AVX-512 detection and Argon2 support#330
Conversation
Adds AVX-512F feature detection and uses VAES presence alongside to detect "good" AVX-512 support, present on Ice Lake/Zen 4 and later. This is to prevent "bad" implementations (specifically early Intel implementations) from automatically being used.
Based on src/blake2/blamka-round-avx2.h
Based on src/argon2_avx2.c
I was unsure if extensions past AVX-512F would be needed, but it turned out that since the primary data element for this code is a 64-bit integer, only AVX-512F is needed.
|
Can you post some benchmark results to compare AVX2 vs AVX512 cache init performance? Also the build is failing on most platforms. |
|
I don't expect more than a quarter of a second saved compared to AVX-256. Argon2 is pretty fast on Zen4/Ice lake. |
GCC/Clang more strictly ensures that the `_xgetbv` macro is only used when the `XSAVE` target feature is enabled. This project is (intentionally) built without strict target features, so instead use an assembly shim that manually uses the intrinsic. Since this is only run when `OSXSAVE` is enabled (and thus the `XSAVE` feature *must* be enabled on the host), this is safe.
|
@NexusXe "20%" faster doesn't mean much if it's 0.16 seconds vs 0.2 seconds to initialize the RandomX cache. Give me the number in seconds on 9950X3D. Yes, it's faster, but what's the point to optimize it if it's so little time already? This is the reason this optimization doesn't exist even in XMRig yet. |
Here's the test data: Indeed, that referenced best-case 20% is from 0.963s to 0.784s.
It matters because reinitializations are not a rare, one-off event. Especially for miners on profit-switching pools, dataset rebuilds happen regularly. Any absolute time saved here directly reduces dead time, allowing the host more time to work.
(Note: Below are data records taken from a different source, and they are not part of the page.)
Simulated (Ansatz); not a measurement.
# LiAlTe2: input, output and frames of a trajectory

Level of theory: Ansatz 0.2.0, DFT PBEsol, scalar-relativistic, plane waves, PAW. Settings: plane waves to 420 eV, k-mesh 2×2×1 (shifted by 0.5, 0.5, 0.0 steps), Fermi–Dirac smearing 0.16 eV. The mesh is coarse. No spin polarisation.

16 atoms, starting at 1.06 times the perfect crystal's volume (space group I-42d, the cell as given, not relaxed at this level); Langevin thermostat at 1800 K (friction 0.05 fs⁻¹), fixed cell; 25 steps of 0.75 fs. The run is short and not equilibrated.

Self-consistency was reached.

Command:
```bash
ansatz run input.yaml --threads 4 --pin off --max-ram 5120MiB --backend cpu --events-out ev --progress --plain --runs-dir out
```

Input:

The exact same reason for there to be an AVX2 implementation. From this standpoint, the SSSE3 implementation could be seen as being "fast enough", yet AVX2 was still implemented. This kind of unilateral improvement, however negligible, is still an improvement.
From my experience, the case for many projects historically omitting AVX-512 acceleration was due to Intel's catastrophic implementations on older parts. This PR explicitly mitigates this by only auto-enabling on parts with better implementations. On these newer parts, using AVX-512 is free. |
In XMRig it's about 0.5-0.6s on 9950X because it has an optimized dataset generation using AVX2 - fast enough, which is why AVX-512 is not there so far. Dataset generation takes the most time, not the cache generation. If anything, AVX2 and AVX-512 code for generating dataset would give much more impact. But still, it's less than a second to switch already, and this optimization adds a lot of code to save so little time. |
The architectural footprint of this PR is actually very lightweight. The avx512-specific files introduced are nearly 1:1 identical to the existing AVX2 implementations, simply using wider registers and consequently fewer intrinsics. For any maintainer familiar with the AVX2 code for blamka/Argon2, the AVX-512 paths introduce zero new complexity. It's structurally identical.
While XMRig's optimizations to dataset generation are excellent, from what I can tell that AVX2 dataset generation code does not currently exist in this repository. If there is interest, I can look into implementing those optimizations as well. However, that is not what this PR is for. |
This repository is not used in miners though, profit-switching is almost exclusively done on the XMRig-MO fork. While I don't have anything against the code in this PR itself, it has better place in XMRig repository (XMRig-MO will pull from it anyway). |


This PR introduces an AVX-512F optimized implementation of the Argon2 round function used during dataset initialization. By reducing instruction cache and decoder pressure, this implementation yields a consistent minor hashrate improvement in benchmarks.
To prevent performance regressions on early Intel AVX-512 implementations (e.g., Skylake-X) that suffer from severe frequency/power state-transition penalties, this path is additionally gated VAES presence (which is only present alongside AVX-512 on more recent microarchitectures). This ensures the AVX-512 path is only auto-enabled on architectures with fixed power scaling (Ice Lake / Zen 4 and newer), where the wider instructions can be utilized without transition penalties.
Support was also added to tests and benchmarks.